If Americans weren't yet skeptical of Johnson's idealistic declarations, or confused by such bold juxtapositions, it would only be a matter of time before popular trust in the executive would wear thin. Just as President Kennedy had expanded—however reluctantly—America's military and political commitment in Southeast Asia, so too did Johnson choose increased mobilization to solve a growing foreign policy dilemma.

Presidents Truman, Eisenhower, and Kennedy hadn't officially intervened in hostilities in Southeast Asia, but they'd laid the groundwork for such action. Johnson's administration was poised to expand the war in Vietnam in order to force an increasingly belligerent North Vietnam to surrender. But the president hoped to avoid committing men, money, and munitions unnecessarily. No president before him had declared war in Vietnam, and he was determined to not be the first. War, he knew, would deprive his administration of the support required for reelection, as well as the vital resources necessary for the success of his Great Society legislation. 

Perhaps most significantly, the recent memory of World War II—the bloodiest war of the 20th century—continued to influence the public's outlook on all future conflicts.

By seeking approval from Congress on the Gulf of Tonkin Resolution, Johnson hoped to avoid becoming fully embroiled in the civil war in Vietnam. Without requesting an official declaration of war, Johnson obtained the authority to bomb select military targets in North Vietnam. Such "restrained" action, he and his advisors hoped, would coerce leaders in Hanoi to submit to American and South Vietnamese demands.

But what Johnson and his advisors didn't acknowledge to Congress or to the American people was that the United States had been entangled in the Vietnamese conflict—and in many ways had exacerbated and even provoked the crisis—since the 1950s. American policies hadn't changed; only the stakes had been altered. President Johnson feared that failure in Vietnam—even in the form of retreat—held alarming implications. 

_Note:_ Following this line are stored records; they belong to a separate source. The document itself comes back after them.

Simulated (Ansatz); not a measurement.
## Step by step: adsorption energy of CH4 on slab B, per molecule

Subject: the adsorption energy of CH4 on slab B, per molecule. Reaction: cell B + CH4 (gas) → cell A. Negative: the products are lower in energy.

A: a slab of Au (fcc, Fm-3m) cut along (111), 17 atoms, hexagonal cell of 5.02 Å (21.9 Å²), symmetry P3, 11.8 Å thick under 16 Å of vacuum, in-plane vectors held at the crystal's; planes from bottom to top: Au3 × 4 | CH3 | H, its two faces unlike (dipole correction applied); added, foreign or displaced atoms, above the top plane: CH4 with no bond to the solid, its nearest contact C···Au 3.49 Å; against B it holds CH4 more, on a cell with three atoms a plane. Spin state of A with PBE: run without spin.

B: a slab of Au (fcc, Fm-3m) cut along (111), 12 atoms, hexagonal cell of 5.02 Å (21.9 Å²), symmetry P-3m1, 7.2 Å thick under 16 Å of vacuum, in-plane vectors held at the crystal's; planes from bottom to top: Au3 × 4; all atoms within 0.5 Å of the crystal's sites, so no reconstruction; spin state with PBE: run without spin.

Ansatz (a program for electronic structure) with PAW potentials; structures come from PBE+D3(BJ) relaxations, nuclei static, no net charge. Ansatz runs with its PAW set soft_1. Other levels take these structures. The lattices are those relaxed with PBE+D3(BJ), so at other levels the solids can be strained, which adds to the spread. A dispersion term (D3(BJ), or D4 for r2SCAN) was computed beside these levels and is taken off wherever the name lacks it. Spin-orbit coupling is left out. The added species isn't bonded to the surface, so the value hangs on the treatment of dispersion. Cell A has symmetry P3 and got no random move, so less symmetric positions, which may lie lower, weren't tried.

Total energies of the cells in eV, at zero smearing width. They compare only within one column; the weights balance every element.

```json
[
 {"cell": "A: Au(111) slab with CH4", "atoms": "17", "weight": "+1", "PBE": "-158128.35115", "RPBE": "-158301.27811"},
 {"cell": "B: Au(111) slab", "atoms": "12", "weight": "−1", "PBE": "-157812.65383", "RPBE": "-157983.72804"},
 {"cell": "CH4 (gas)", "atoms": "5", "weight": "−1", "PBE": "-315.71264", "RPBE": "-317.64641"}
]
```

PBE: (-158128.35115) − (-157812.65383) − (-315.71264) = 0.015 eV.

"If I left that war and let the communists take over South Vietnam," Johnson reflected years later in an interview, "then I would be seen as a coward and my nation would be seen as an appeaser, and we would both find it impossible to accomplish anything for anybody anywhere on the entire globe."49 

To lose in Vietnam was to lose everywhere.

Promises Broken

During the 1964 presidential campaign, Johnson vowed that his administration wouldn't send American ground troops to Vietnam. But the promise, however genuine, couldn't be kept. Just months after winning the election, Johnson chose to follow advice from the National Security Council to deploy U.S. combat soldiers to South Vietnam. Without an official declaration, the United States waged an ever-widening war.

By 1968, the number of American GIs in Vietnam had exceeded 500,000 and the U.S. had dropped more tons of bombs in Southeast Asia than all those used in World War II. In addition, U.S. fighter pilots spread chemicals that destroyed forests and crops, and released napalm, a thick form of gasoline that seared the skin of all those exposed to it. Johnson authorized the Army to pursue Viet Cong guerrilla soldiers in "search and destroy" operations in the jungles of South Vietnam. These operations were often unorganized, chaotic missions that resulted in the deaths of many civilians. 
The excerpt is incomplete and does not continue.